Exception Handling Design

Question

I am trying to design an exception hierarchy for logging errors.
These logs will be used only by developers and not by users.
This is a base class that I came up with.

#ifndef TSTRING_TYPEDEF
#define TSTRING_TYPEDEF
    typedef std::basic_string <TCHAR> tstring ; 
#endif
struct BaseException // Derive from some standard exception
{
BaseException () ;
BaseException (const tstring &strWhat) ;
BaseException (const tstring &strWhat, const unsigned long ulErrorcode) ;

// ...Omitted functions here

void AddDetail (const tstring &strWhat) ;
void AddDetail (const tstring &strWhat, const unsigned long ulErrorcode) ;
tstring GetErrorString () const ;

private:
bool m_bValidErrorCode ;
std::vector <tstring> m_vecDetails ;
unsigned long m_ulErrorCode ;
};

The idea is that an inner function will not always have all the necessary details needed to give useful debugging information, so an inner function will load up an exception with whatever details it can and then throw the exception. The exception will be caught where it can be handled and more information may be added.

The error code will usually just be whatever ::GetLastError() returns (if applicable).

Please note that I won't be catching/wrapping bad alloc calls with this, so I'm not worried about making heap allocations with string and vector.

My questions:

1. I've been searching online for exception class design, and haven't found anything like this. This worries me. Is there something wrong with designing exceptions this way?
2. Are there any considerations to think about when deriving from one of the standard exceptions? Or should I just derive from std::exception and not worry about?
3. One problem with this design is that the format of the string is dependent on this class. Is there any good way to decouple this?

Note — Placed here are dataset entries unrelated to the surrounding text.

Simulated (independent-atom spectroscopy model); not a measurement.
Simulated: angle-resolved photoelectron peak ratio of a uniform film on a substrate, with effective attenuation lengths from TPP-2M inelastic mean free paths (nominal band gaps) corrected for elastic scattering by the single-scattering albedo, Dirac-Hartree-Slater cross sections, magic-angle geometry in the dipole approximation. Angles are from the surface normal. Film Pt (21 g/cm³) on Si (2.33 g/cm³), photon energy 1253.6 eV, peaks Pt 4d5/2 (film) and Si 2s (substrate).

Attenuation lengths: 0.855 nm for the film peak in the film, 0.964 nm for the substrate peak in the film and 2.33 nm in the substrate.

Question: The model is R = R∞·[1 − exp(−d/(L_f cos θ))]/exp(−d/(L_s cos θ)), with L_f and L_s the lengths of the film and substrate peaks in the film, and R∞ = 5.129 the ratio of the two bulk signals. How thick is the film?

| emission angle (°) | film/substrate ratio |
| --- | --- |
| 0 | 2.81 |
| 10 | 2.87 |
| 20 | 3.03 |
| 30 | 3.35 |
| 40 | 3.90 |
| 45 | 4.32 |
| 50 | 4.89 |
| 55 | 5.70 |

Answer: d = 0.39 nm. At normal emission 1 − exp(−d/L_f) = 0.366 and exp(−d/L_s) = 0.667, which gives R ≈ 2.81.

For example, let's a say we have files like this:

MainProcess.h

class MainProcess
{
public:
    // ctors, dtor, functions, etc...
private:
    Config m_config ;
    // ...
};

Config.h

class Config
{
public:
    // ctors, dtor, etc...
std::string ReadValue (const tstring &strFile, const tstring &strSection, 
    const tstring &strKey, const bool bRequired = true, 
    const tstring &strDefault = _T ("")) const ;

void WriteValue (const tstring &strFile, const tstring &strSection,
    const tstring &strKey, const tstring &strValue) const ;
};

class ConfigReadException // Derive from something
{
// ctors, dtor, etc...
private:
tstring strFile ;
tstring strSection ;
tstring strKey ;
tstring strDefault ;
};

class ConfigWriteException // Derive from something
{
// ctors, dtor, etc...
private:
tstring strFile ;
tstring strSection ;
tstring strKey ;
tstring strValue ;
};

In this case, these ConfigExceptions provide only relevant data and no specific format. But if we do this, then we may end up having to catch many different kinds of exceptions that would clutter our code.

Is it a better practice to have exception classes similar to BaseException or is it better to have exception classes to similar to ConfigReadException and ConfigWriteException, or is there a middle ground?

Answer 1

1) I've been searching online for exception class design, and haven't found anything like this. This worries me. Is there something wrong with designing exceptions this way?

Here is my opinion: What is a 'good number' of exceptions to implement for my library?

2) Are there any considerations to think about when deriving from one of the standard exceptions? Or should I just derive from std::exception and not worry about?

You should probably derive from std::runtime_error.

3) One problem with this design is that the format of the string is dependent on this class. Is there any good way to decouple this?

Use the string in the exception solely for logging (not for generating a user error message). The exception will generally carry technical information that is not relevant to the user.

But when displaying information to the user you should generate a formatted string at the catch point (not the throw point). This is because you can not tell what the output device is going to be used at the throw point.